I want everyone to be monsters. I want the world to be made up of monstrous individuals, monstrous communities, and monstrous systems of support, care, expression, and invention.

Oftentimes, monsters are defined as evil, depraved, inhuman, or animalistic beings by a dominant culture that characterizes them as such. These frameworks that rationalize a person or people as ‘bad’ have been used for time immemorial to justify the oppression of some for the benefit of others - the oppressors. When we fear monsters, we do so because they show us the things that we don’t want to see. They expose what is ‘supposed’ to remain hidden. The word monster comes in part from the latin verb ‘monstrare’ - to show, and also from ‘monere’ - to remind, admonish, warn, and instruct. In this sense, to be a monster is to reveal and protest something. The fact that monsters are also characterized as ‘abnormal’ and ‘abominations’ suggests something about what the “monster” is revealing, and who they are protesting. Monsters go against what is ‘supposed’ to be, and in doing so expose our assumptions and presumptions.

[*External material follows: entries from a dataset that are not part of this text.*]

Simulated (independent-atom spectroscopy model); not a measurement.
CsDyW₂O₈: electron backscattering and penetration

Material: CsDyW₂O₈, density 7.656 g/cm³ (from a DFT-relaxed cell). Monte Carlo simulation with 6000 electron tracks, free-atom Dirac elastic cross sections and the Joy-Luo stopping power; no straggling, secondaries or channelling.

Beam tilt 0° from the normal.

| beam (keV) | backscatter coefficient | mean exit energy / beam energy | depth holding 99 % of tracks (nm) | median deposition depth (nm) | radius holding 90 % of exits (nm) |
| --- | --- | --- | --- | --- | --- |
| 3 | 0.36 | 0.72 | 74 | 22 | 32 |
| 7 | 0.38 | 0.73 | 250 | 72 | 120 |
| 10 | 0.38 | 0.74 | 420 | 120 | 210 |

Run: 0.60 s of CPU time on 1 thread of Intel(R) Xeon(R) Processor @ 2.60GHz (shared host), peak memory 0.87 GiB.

I want a reclamation, a new ownership of these characteristics that have long been villainized, and that often represent the best of us. To be a monster is to be outspoken, to challenge the status quo, to engender healing, to be a part of a greater community, and to be what it is natural for you to be (mythological figures worldwide provide examples - Baubo, witches, selkies, etc). These natural powers have been suppressed at the behest of dominant cultures and systems than require our complicity as villains and victims. Instead, let us be monsters, with bared teeth and sharp claws, and tear down what we’ve been told is ‘supposed to be,’ instead creating a new, monstrous world.